Write a data frame to a comma-delimited file: readr::write_csv

Arguments Default Option
file File or connection
delim ',', ';', '/'
na "NA" string
append FALSE FALSE/TRUE
col_names TRUE FALSE/TRUE
quote_escape "double" "double", "backslash", "none"
eol "\n"
  1. append: If FALSE, will overwrite existing file. If TRUE, will append to existing file. In both cases, if the file does not exist a new file is created.

    getwd()
    if (!dir.exists('./output')) {dir.create('./output')}
    
    write_csv(sas, "./output/output.csv", append = FALSE)
    write_csv(sas, "./output/output.csv", append = TRUE) 
  2. col_names: If FALSE, column names will not be included at the top of the file. If TRUE, column names will be included. If not specified, col_names will take the opposite value given to append.

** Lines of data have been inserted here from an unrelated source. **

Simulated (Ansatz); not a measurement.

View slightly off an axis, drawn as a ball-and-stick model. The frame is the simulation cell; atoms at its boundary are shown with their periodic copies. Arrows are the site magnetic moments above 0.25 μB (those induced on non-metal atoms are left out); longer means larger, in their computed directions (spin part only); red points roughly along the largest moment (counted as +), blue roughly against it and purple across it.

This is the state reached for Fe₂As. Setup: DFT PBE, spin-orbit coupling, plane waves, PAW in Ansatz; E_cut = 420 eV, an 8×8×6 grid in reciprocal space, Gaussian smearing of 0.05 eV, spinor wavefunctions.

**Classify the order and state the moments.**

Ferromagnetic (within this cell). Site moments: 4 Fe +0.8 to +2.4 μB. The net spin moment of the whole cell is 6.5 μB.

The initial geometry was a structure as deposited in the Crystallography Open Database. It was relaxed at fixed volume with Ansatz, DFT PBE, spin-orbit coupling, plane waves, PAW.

    write_csv(sas, "./output/output.csv", col_names = FALSE)
    write_csv(sas, "./output/output.csv", col_names = TRUE)
  3. eol: The end of line character to use. Most commonly either "\n" for Unix style newlines, or "\r\n" for Windows style newlines.

    write_csv(sas, "./output/output.csv", eol = " a\n")
  4. quote_escape: The type of escaping to use for quoted values, one of "double", "backslash" or "none".

    write_csv(sas, "./output/output.csv", quote_escape = "none")

Write a data frame to a excel file: openxlsx::write.xlsx

Arguments Default Option
asTable FALSE
creator NULL string
sheetName NULL string
gridLines TRUE TRUE/FALSE
tabColour NULL yellow
zoom 100 10400
startCol 1 vector or numberic
startRow 1 vector or numberic
xy c(1, 1) vector
colNames/col.names TRUE TRUE/FALSE
rowNames/row.names FALSE TRUE/FALSE
headerStyle NULL custom by createstyle()
borders NULL "surrounding", "columns" or "rows" or NULL
borderColour NULL color
borderStyle NULL custom by createstyle()
keepNA FALSE TRUE/FALSE
na.string NULL string
firstActiveRow 1 numeric
firstActiveCol 1 numeric
firstRow FALSE TRUE/FALSE
firstCol FALSE TRUE/FALSE
colWidths NA "auto"
overwrite TRUE TRUE/FALSE
  1. asTable: whether with border and filter button, FALSE by default

  2. creator: A string specifying the workbook author

  3. sheetName: Name of the worksheet

  4. gridLines: A logical. If FALSE, the worksheet grid lines will be hidden.

  5. tabColour: Colour of the worksheet tab

  6. zoom: A numeric between 10 and 400. Worksheet zoom level as a percentage.

    write.xlsx(
      sas,
      "./output/output.xlsx",
      asTable = TRUE,
      creator = "yuhang",
      sheetName = 'name',
      gridLines = TRUE,
      tabColour = 'yellow',
      zoom = 200
    )
  7. startCol: A vector specifying the starting column(s) to write df

  8. startRow: A vector specifying the starting row(s) to write df

  9. xy: An alternative to specifying startCol and startRow individually. A vector of the form c(startCol, startRow)

  10. colNames/col.names: If TRUE, column names of x are written.

  11. rowNames/row.names: If TRUE, row names of x are written.

  12. headerStyle: Custom style to apply to column names.

  13. borders: Either "surrounding", "columns" or "rows" or NULL.

  14. borderColour: Colour of cell border, only borders is not NULL

  15. borderStyle: Border line style, customize by createstyle()

    write.xlsx(
      sas,
      "./output/output.xlsx",
      startCol = 4, startRow = 3,
      # xy = c(2, 3),
      col.names = FALSE,
      rowNames = TRUE,
      borders = "surrounding", borderColour = "blue"
    )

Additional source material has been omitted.